UK: Shareholder Activism

Last Updated: 23 April 2003
Article by Jon Harris

Shareholders are suffering. The downturn in the global economy and recent financial scandals have affected them badly. They are now asking questions and demanding action of companies. But what can shareholders do and how companies should react?

Shareholder activism is on the rise. Witness the recent signs - the attempts by Hermes to remove Sir Angus Grossart from the board of Scottish Investment Trust and the announcement in April 2002 that Stelios Haji-Ioannu would step down from the board of easyJet at the company's 2003 AGM. Shareholders in Glaxo Smithkline forced a climb-down from plans nearly to double the $10 million benefits package of the chief executive and in January 2003 The National Association of Pension Funds objected to the make-up of the boards of BOC and Bellway.

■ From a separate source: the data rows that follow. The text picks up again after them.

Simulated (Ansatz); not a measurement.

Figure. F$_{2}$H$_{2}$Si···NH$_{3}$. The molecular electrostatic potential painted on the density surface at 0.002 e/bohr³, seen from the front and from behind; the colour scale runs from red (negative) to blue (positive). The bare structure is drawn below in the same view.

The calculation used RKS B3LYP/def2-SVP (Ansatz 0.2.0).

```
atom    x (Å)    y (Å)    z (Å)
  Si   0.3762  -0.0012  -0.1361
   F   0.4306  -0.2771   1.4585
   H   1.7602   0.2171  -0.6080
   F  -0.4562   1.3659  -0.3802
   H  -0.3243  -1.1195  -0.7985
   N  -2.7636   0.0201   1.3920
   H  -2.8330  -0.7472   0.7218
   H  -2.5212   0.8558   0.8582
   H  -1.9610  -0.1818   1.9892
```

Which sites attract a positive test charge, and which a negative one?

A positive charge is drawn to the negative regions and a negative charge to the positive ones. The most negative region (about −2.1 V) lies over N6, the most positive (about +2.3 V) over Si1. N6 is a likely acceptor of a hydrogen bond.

Although investors can bring informal complaints to the board, under the Companies Act 1985 shareholders can also requisition EGMs and circulate resolutions for discussion at the company's AGM.

Requisitioning an EGM

Members of a company holding one tenth of the paid up capital carrying the right to vote at a general meeting can require the directors of the company to convene an EGM. The requisition must:

  • state the object of the meeting
  • be signed by the members requisitioning the meeting
  • be deposited at the registered office of the company

Proposing an AGM resolution

Shareholders representing not less than 5% of the voting rights in the company or no less than 100 shareholders holding shares in the company on which there has been paid up an average sum, per member, of not less than £100 can require the company to circulate a resolution for discussion at the AGM. The requisition must be signed by all the requisitionists and must be deposited at the company's registered office at least six weeks before the meeting, if requiring notice of a resolution or, if not, one week before the meeting.

The Company's reaction

The company should check that the requirements of the Companies Act (referred to above) have been complied with by the requisitionists.

The company should check to see whether the resolutions are capable of being passed:

  • a resolution must be sufficiently precise to be binding
  • a resolution must not conflict with the provisions of the company's articles of association
  • a resolution must not attempt to interfere with the management of a company as articles normally vest responsibility for the management of the company with its directors

Tactics

The requisitioning of an EGM or the proposal of a resolution at an AGM can be used as a method for shareholders to begin negotiations with the directors of a company about a particular issue they are unhappy with. The requisitioning of an EGM or the proposal of an AGM resolution could bring unwelcome publicity to the company and companies often agree a compromise position with the requisitioning shareholders in return for the shareholders dropping the requisition.

Other Powers

Removal of a director

The Companies Act 1985 gives a company the power by ordinary resolution to remove a director, however, special notice (28 days' notice to the company of the intention to move the resolution) has to be given. The director in question also has the right to be heard on the resolution at the meeting.

Minority shareholder action

Under the Companies Act 1985 a shareholder can apply to the court, by petition, for an order on the grounds that the company's affairs are being conducted in a manner which is unfairly prejudicial to interests of its members generally or of some part of its members.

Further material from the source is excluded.